It's a new year, a new Congress and a newly chastened president. What can we expect in the year ahead for the most important issue of our time: bringing federal deficits and the national debt under control?
I have been dour and pessimistic about the prospects for balancing the budget for several years now. Yet, for the first time, despite the tax-and-budget deal struck in the dying days of the Pelosi-Reid Congress, I see tantalizing glimmers of hope. As I have argued repeatedly, Americans have a window of opportunity of four or five years before we enter the "event horizon" of the black hole we call the national debt. At that point, when interest payments on the debt mount faster than we can possibly hope to cut the budget, there is no return. But maybe, just maybe, we can avoid that fate.
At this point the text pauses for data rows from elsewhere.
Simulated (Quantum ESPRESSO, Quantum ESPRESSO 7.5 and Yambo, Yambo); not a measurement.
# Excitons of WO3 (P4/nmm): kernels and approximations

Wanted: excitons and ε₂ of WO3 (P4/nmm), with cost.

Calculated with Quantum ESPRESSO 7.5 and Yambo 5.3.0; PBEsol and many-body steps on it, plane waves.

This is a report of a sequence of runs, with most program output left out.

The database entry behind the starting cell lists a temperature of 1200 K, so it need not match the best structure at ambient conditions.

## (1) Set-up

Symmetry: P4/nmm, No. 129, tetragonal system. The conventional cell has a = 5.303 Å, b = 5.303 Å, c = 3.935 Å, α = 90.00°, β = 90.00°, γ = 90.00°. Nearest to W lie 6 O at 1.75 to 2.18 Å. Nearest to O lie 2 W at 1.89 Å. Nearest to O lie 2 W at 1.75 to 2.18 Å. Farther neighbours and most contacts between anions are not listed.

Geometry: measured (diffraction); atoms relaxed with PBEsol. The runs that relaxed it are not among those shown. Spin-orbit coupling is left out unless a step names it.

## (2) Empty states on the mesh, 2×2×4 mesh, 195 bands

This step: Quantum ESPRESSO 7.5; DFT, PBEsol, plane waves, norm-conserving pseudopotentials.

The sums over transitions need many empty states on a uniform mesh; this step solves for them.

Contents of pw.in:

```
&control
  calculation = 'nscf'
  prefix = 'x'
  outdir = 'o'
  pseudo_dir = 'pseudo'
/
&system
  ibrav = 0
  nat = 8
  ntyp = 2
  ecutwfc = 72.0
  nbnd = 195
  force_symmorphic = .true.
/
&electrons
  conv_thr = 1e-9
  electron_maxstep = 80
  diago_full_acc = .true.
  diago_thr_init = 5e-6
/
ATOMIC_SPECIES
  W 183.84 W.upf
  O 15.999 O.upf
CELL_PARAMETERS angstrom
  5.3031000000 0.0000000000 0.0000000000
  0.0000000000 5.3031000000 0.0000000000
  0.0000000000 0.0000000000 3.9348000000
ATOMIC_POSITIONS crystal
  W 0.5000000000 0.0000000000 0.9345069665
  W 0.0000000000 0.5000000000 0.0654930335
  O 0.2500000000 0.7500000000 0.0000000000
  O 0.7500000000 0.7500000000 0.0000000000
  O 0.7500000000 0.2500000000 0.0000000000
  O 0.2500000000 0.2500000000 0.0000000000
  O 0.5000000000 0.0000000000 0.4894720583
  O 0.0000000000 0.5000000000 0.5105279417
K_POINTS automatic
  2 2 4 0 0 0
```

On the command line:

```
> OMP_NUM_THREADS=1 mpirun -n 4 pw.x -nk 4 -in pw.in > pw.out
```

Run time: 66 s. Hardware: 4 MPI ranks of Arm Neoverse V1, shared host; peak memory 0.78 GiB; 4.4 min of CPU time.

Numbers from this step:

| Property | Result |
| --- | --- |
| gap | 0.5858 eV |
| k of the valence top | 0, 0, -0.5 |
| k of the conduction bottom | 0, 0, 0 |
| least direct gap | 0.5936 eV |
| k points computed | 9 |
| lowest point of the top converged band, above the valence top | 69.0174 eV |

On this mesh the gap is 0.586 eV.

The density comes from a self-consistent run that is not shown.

There are many reasons for pessimism, but I won't rehash them here. Just go back and read the last 200 posts on my "Boomergddon" blog. Here are some reasons to think we just may pull things out:
Republicans control the purse strings in Congress. The new leadership of the House of Representatives has vowed to roll back discretionary domestic spending by $100 billion to pre-TARP, pre-Stimulus levels. That will close only one-tenth of the $1 trillion-a-year budget gap that needs addressing, but it's a start. We have to be realistic: There is only so much domestic spending that can be cut while Democrats still control the Senate, the presidency and... the mainstream media. Cutting spending by $100 billion a year is progress of a sort.
The impetus for tax reform is building. The U.S. tax code is an abomination and the "solutions" proffered by the Pelosi-Reid wing of the Democratic Party -- repealing the Bush tax-rate cuts -- would have made things worse. The problem is that tax rates are too high, punishing industry and thrift and driving capital into less-productive tax shelters, while the code is also riddled with $1 trillion in exemptions, deductions, credits and other loopholes. The higher rates go, the more pressure there is for special interest groups to seek carve-outs for themselves. Thus, the tax system is neither fair nor efficient.
Erskine Bowles and Alan Simpson, the co-chairs of the Obama deficit commission, made a powerful argument for tax simplification. Eliminating the loopholes would broaden the tax base, making it possible to both bring down tax rates (thus stimulating economic activity) and bringing in more tax revenues (thus reducing the deficit). The idea has appeal across the ideological spectrum. Further, President Obama has endorsed the idea of closing corporate tax loopholes in exchange for lower corporate tax rates, an intellectual breakthrough for him. Republicans are still hung up on the idea that eliminating a special-interest loophole is the moral equivalent to a tax hike, which their hero Ronald Reagan knew it clearly is not. If the GOP can get past that mental tic, it may be possible to enact tax reform that could close the budget gap by a couple hundred billion dollars more.
The economy is recovering. Economic activity slowed last year as business pulled back into its turtle shell, terrified of what punishing new laws, regulations and edicts would emanate from Congress and the Obama administration. A GOP-controlled House will put a lid on new job-killing initiatives and even may roll back some of the excesses associated with Obamacare. There are signs that business, which has piled up immense hoards of cash, will start investing again. Stronger economic growth could bring in unexpected revenue.
Trimming spending, reforming the tax code and stronger-than-expected economic growth is the most we can realistically expect from the next two years of divided government. And even if all three possibilities pan out as I hope, the job of restoring integrity to the budget will have advanced maybe 20 or 30 yards down the ballfield -- with another 70 to 80 yards to go. Still, any progress we make in the next two years will make it easier to finish the job in 2013, if and when fiscal conservatives can take control of the Senate and the presidency.
Don't make too much of this brief effusion of optimism. Given the perversity of human nature and the depravity of Congress, it is entirely possible that none of these things will come true. In fact, I'm feeling remorse for even engaging in such wishful thinking. But without hope, we have no reason to struggle onward. So, let us enjoy the moment.